Shortly before the Nov. 6 presidential election, defense contractors, including Lockheed-Martin, were preparing to publish layoff notices to their employees in order to comply with provisions of the WARN Act, Worker Adjustment and Retraining Notification Act.
The law requires employers with 100 or more employees to give a minimum 60-day notice of expected plant closures or mass layoffs. Knowing that a $500 billion defense spending cut was due to be implemented the first week in January as part of sequestration, defense contractors were concerned.
They had every right to be.
Nonetheless, the Obama administration told the contractors to hold off. It would have looked bad and hurt the president’s case for re-election, you know. The White House even suggested somewhat of an immunity plan, offering to reimburse contractors for damages and legal expenses stemming from their failure to inform their employees that layoffs and plant closures were right around the corner according to an ABC News report. Top Republican lawmakers were livid.
Now that the president has the second term he wanted, falling off the so-called “fiscal cliff” isn’t such a big deal. It’s coming. President Obama knows it, Congress knows it, defense contractors know it, and soon, so will their employees.
“Administration officials have given Defense Department number crunchers the green light to begin planning for the $500 billion in budget cuts set to go into effect in January,” The Hill reported Tuesday.

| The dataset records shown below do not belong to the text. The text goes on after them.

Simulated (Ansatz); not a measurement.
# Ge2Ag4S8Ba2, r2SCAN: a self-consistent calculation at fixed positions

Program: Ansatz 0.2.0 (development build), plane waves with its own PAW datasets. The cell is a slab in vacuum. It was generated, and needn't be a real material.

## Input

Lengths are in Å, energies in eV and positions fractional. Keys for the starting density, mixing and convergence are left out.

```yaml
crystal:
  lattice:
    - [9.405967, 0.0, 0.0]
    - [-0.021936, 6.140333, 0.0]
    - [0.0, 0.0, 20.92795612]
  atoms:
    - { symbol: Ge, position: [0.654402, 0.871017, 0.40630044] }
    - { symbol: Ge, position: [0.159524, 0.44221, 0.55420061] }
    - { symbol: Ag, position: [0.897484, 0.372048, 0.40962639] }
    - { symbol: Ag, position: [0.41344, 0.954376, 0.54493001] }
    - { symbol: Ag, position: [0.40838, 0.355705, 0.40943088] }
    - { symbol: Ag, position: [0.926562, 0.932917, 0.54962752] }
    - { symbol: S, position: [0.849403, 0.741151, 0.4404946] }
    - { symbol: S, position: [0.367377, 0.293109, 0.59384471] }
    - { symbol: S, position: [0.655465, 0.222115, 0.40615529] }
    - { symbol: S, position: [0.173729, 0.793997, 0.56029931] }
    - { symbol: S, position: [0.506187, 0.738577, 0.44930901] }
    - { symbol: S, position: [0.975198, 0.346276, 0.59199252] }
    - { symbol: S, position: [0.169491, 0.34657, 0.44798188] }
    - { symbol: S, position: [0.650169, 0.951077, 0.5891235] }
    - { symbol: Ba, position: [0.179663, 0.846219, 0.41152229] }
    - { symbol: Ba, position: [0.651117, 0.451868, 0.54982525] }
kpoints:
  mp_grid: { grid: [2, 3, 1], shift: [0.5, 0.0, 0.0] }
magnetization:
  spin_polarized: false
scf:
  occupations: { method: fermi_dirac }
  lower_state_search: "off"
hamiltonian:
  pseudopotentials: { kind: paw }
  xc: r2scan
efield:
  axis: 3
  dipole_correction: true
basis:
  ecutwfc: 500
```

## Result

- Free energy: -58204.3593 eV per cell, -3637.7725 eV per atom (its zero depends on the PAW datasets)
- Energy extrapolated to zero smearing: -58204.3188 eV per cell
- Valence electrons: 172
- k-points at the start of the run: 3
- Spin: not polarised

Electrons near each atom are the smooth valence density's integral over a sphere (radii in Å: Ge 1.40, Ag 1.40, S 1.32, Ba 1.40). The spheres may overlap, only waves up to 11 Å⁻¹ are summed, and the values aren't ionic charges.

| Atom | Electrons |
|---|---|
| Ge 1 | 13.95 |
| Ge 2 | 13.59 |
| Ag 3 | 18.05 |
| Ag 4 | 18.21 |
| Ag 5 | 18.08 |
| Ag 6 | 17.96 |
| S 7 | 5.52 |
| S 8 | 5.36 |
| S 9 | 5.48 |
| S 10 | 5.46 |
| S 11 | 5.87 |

“I think there’s a creeping sense of pessimism in the defense sector,” defense analyst Loren Thompson told The Hill. “I don’t think most people in the industry really understand why their pleas have [been ignored].”
I’m sure the president knew by the end of October that his own inflexibility would result in a failure to reach any sort of an agreement in the fiscal cliff talks. But he got what he wanted — re-election. That, I suppose, is the important thing. To him anyway.